Monitoring vs. Observability

Monitoring tells you when something is broken. Observability tells you why. A good DevOps setup needs both. In practice, that means collecting three types of data:

  • Metrics — numbers over time (CPU usage, request rate, error rate)
  • Logs — timestamped events from your applications and infrastructure
  • Traces — the path a request takes through your system

In this guide, we'll set up Prometheus for metrics collection and Grafana for visualization using Docker Compose.

Step 1: Docker Compose Setup

Create a docker-compose.yml:

version: '3.8'

services:
  prometheus:
    image: prom/prometheus:latest
    container_name: prometheus
    ports:
      - "9090:9090"
    volumes:
      - ./prometheus.yml:/etc/prometheus/prometheus.yml
      - prometheus_data:/prometheus
    command:
      - '--config.file=/etc/prometheus/prometheus.yml'
      - '--storage.tsdb.retention.time=15d'
    restart: unless-stopped

  grafana:
    image: grafana/grafana:latest
    container_name: grafana
    ports:
      - "3000:3000"
    environment:
      - GF_SECURITY_ADMIN_PASSWORD=devopspack
    volumes:
      - grafana_data:/var/lib/grafana
    depends_on:
      - prometheus
    restart: unless-stopped

  node-exporter:
    image: prom/node-exporter:latest
    container_name: node-exporter
    ports:
      - "9100:9100"
    volumes:
      - /proc:/host/proc:ro
      - /sys:/host/sys:ro
      - /:/rootfs:ro
    command:
      - '--path.procfs=/host/proc'
      - '--path.sysfs=/host/sys'
    restart: unless-stopped

volumes:
  prometheus_data:
  grafana_data:

Step 2: Configure Prometheus

Create prometheus.yml:

global:
  scrape_interval: 15s
  evaluation_interval: 15s

alerting:
  alertmanagers:
    - static_configs:
        - targets: []

rule_files:
  - "alerts.yml"

scrape_configs:
  - job_name: 'prometheus'
    static_configs:
      - targets: ['localhost:9090']

  - job_name: 'node-exporter'
    static_configs:
      - targets: ['node-exporter:9100']

  - job_name: 'your-app'
    static_configs:
      - targets: ['your-app:8080']
    metrics_path: '/metrics'

Step 3: Create Alerts

Create alerts.yml — these are the three alerts every production system needs:

groups:
  - name: infrastructure
    rules:
      - alert: HighCPUUsage
        expr: 100 - (avg(rate(node_cpu_seconds_total{mode="idle"}[5m])) * 100) > 85
        for: 5m
        labels:
          severity: warning
        annotations:
          summary: "High CPU usage detected"
          description: "CPU usage is above 85% for 5 minutes"

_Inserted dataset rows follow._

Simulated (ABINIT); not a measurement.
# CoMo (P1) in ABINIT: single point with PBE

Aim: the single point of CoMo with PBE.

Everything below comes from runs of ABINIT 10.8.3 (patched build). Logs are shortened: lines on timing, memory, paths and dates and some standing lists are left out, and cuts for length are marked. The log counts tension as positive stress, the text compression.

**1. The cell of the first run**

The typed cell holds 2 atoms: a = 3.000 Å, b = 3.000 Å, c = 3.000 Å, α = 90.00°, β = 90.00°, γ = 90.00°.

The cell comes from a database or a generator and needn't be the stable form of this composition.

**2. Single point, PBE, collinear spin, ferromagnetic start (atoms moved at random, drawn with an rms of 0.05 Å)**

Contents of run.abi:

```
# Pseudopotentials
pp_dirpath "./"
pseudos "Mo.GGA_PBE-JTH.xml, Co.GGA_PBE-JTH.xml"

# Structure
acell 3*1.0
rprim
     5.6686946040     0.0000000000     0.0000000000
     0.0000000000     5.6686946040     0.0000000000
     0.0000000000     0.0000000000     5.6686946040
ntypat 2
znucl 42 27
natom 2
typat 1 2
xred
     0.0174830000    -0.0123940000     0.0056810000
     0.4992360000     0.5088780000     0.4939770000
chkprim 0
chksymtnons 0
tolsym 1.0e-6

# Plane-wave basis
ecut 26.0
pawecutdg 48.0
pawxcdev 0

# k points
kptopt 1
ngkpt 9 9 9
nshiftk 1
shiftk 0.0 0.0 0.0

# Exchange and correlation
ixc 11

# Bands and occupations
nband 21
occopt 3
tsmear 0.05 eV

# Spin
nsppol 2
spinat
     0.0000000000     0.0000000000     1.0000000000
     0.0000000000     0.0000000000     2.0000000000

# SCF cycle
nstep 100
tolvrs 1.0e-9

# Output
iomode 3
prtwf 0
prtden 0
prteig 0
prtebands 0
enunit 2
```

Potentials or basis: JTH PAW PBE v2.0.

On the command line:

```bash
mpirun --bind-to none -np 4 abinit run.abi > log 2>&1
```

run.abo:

      - alert: LowDiskSpace
        expr: (node_filesystem_free_bytes / node_filesystem_size_bytes) * 100 < 10
        for: 1m
        labels:
          severity: critical
        annotations:
          summary: "Low disk space"
          description: "Less than 10% disk space remaining"

      - alert: ServiceDown
        expr: up == 0
        for: 1m
        labels:
          severity: critical
        annotations:
          summary: "Service is down"
          description: "{{ $labels.job }} has been down for more than 1 minute"

Step 4: Launch and Connect Grafana

docker compose up -d

# Check everything is running
docker compose ps

# Prometheus UI
open http://localhost:9090

# Grafana (login: admin / devopspack)
open http://localhost:3000

In Grafana, add Prometheus as a data source: Settings → Data Sources → Add data source → Prometheus. Set the URL to http://prometheus:9090 and click Save & Test.

Step 5: Import a Dashboard

Instead of building dashboards from scratch, import the official Node Exporter dashboard:

  1. Go to Dashboards → Import
  2. Enter dashboard ID 1860 (Node Exporter Full)
  3. Select your Prometheus data source
  4. Click Import

You now have a full system dashboard showing CPU, memory, disk, and network — all in real time.

Key Metrics to Watch

  • CPU — alert above 85% sustained for 5+ minutes
  • Memory — alert above 90% used
  • Disk — alert below 10% free (and below 5% as critical)
  • HTTP error rate — alert if 5xx responses exceed 1% of traffic
  • Response time (p99) — alert if the 99th percentile exceeds your SLA

Good monitoring catches problems before your users do. Set it up early, tune your thresholds over time, and make sure your alerts actually reach your team — a silent alert is no alert at all.